Showing posts with label I want a mudroom. Show all posts
Showing posts with label I want a mudroom. Show all posts

Sunday, October 10, 2010

Affluenza


"Are we poor, Mom?" Molly asked.

I wondered how a girl, riding in a spacious, year old car, fresh off of a not inexpensive weekend soccer tournament, could imagine we were poor.

True, there has been talk about "cutting back" at the See household of late. Gone are the landscape guys, the once a week Asian food, pool membership and other luxuries. I'm clipping coupons. Our much-touted trip to Europe was replaced by free vouchers for a day at a local amusement park, and there won't be replacement windows in our near future, unless you mean replacing the duct-taped cardboard that covers one pane with a fresh piece.

But POOR? Oh my goodness. You would think that with our big project this year, to build 2 wells in developing nations, Molly would understand that we have it much, much better than the rest of the world. And I think she does. But, like me, she frequently, and not very flatteringly, swings back and forth between gratefulness and covetous.

We live in an expensive, affluent region. Many people in our area have been affected by the economic downturn, but the cars on the roads scream luxury, the houses are enormous, and people wait for an hour to get a table at our over-priced chain restaurants.

After leaving a lovely party in a beautiful home yesterday, Molly said, "Mom, when I see a house like that, it makes me think ours is small and junky." Instead of launching into my spiel about consumerism and the need to have our priorities straight, I replied, "I know. I feel the same way."

She and I had been having a major mind-meld in that moment, yet was brave enough to express what we both were thinking. You see, before we'd even put our seat belts on, I had mentally moved our family into that lovely house and pictured myself sitting on the back porch surveying the estate, not a care in the world.

Why is it that we know we have enough, and are grateful for it, but when MORE MORE MORE is in our face we feel somehow diminished, grasping, dissatisfied?

I found myself getting grumpy about the same issue earlier this weekend, and I've had 41 years to Molly's 9 to realize that, "the most important things in life aren't things." I pondered how I was always in the top of my class yet I've spent the better part of my adult life unemployed or underemployed in part-time gigs. This was by choice, but I've started to wonder if it was the best choice. I worry if I'll be employable in the future.

Could be that hearing a guy I went to middle school with has a full-sized basketball court IN his house colored my thinking a tad green.
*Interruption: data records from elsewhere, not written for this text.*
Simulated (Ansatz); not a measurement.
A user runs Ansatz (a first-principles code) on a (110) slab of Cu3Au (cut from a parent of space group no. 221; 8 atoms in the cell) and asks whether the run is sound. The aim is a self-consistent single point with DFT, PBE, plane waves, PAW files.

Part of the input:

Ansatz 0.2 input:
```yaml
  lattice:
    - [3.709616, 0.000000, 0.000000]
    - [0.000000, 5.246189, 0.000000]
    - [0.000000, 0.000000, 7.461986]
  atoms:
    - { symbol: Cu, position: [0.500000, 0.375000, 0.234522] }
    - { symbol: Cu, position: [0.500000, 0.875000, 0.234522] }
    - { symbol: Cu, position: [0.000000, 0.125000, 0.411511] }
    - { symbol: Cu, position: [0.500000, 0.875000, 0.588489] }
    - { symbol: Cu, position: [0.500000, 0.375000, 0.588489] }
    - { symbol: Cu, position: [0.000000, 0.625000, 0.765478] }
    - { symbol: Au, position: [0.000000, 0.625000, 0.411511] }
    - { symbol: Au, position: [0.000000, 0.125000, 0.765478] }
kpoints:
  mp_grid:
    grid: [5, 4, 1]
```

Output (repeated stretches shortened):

Today I pulled up to my favorite thrift store on 50% off day (thanks, Christopher Columbus!). After circling the jammed parking lot for 25 minutes, I gave up and went home. Not only did I have a chance to remind myself that I wanted, but did not need, more THINGS, the crowds of people there, many of whom had taken the bus or walked long distances to get there, made me realize that I have much to be grateful for.

And if I ever forget to be grateful, I am poor indeed.